Various studies have established that men are more involved in criminal activities than their female counterparts. In this regard, the outcome is commonly known as the gender gap in offending and explains the enormous disparity between the significant male and female population in federal prisons. In 2009, a study by Rennison highlighted the narrowing gender gap in offending and attributed the decline to a convergence attributed to an increase in female convictions. However, the study emphasized the lack of accurate findings on the violent offending instances involving women. In the same vein, the study failed to attribute the decline to critical aspects such as race, which influence the outcomes in the criminal justice system. For this reason, researchers should investigate the rising female convictions for violence because of their inability to portray accurate results that depict the actual gender gap in offending in the U.S. and beyond.

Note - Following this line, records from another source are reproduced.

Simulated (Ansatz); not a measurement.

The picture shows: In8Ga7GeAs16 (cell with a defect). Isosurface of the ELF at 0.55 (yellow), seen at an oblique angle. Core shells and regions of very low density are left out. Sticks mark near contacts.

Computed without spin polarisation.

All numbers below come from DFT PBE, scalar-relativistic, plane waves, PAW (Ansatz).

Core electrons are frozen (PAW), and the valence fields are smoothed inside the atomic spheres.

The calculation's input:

According to a recent survey by the Drug Policy Organization, more than 60% of women are serving time for nonviolent drug offenses. Compared to their male counterparts, who are mostly sentenced to federal prison because of their violent behavior, women serving time could have been vindicated if the same criteria were adopted in the criminal justice system operations (Drug Policy Organization, N.D.). The survey highlights an ethical grey area influenced by the need to associate women with violence to explain the declining gender gap offending gap in the U.S. and other parts of the world.
Surprisingly, the study takes a deep dive and highlights how aspects of race affect women of color, who form a majority of the female population in federal prisons. Notably, the role of the plea bargain system discourages women of color from standing trial where they could have been acquitted due to solid legal representation (Estrada, Bäckman, & Nilsson, 2016). However, their economic status and the manipulative tactics deployed by the prosecutors pose a significant problem that hinders them from standing trial. From this realization, many women of color arrested for nonviolent charges end up serving time when their cases would have been in court and received favorable outcomes.
One approach that should be used to oversee the trial process in the American criminal justice system is evaluating the prosecutor’s powers and their influence in the court system. In many instances, prosecutors manipulate the defendants by creating a climate of fear, which discourages female offenders from facing trial in court (Rennison, 2009). Likewise, policymakers should review the draconian measures that expose female offenders charged for nonviolent crimes to harsh and longer sentences in federal prisons. It will be easier for scholars to develop accurate findings that depict the actual gender gap in offending in the world today.
Researchers should evaluate the rising female convictions for violence because of their inability to portray accurate results that depict the actual gender gap in offending in the U.S. and beyond. Notably, the declining gender gap in offending fails to demonstrate the role of racial attributes in the American criminal justice system. On many occasions, women of color are exposed to harsh conditions instead of their white counterparts, who can bypass the manipulation from the prosecutors. Hence, imposing various measures to contain the powers of the prosecution and uphold the integrity of the trial process will depict an accurate gender gap in offending in the U.S. and beyond.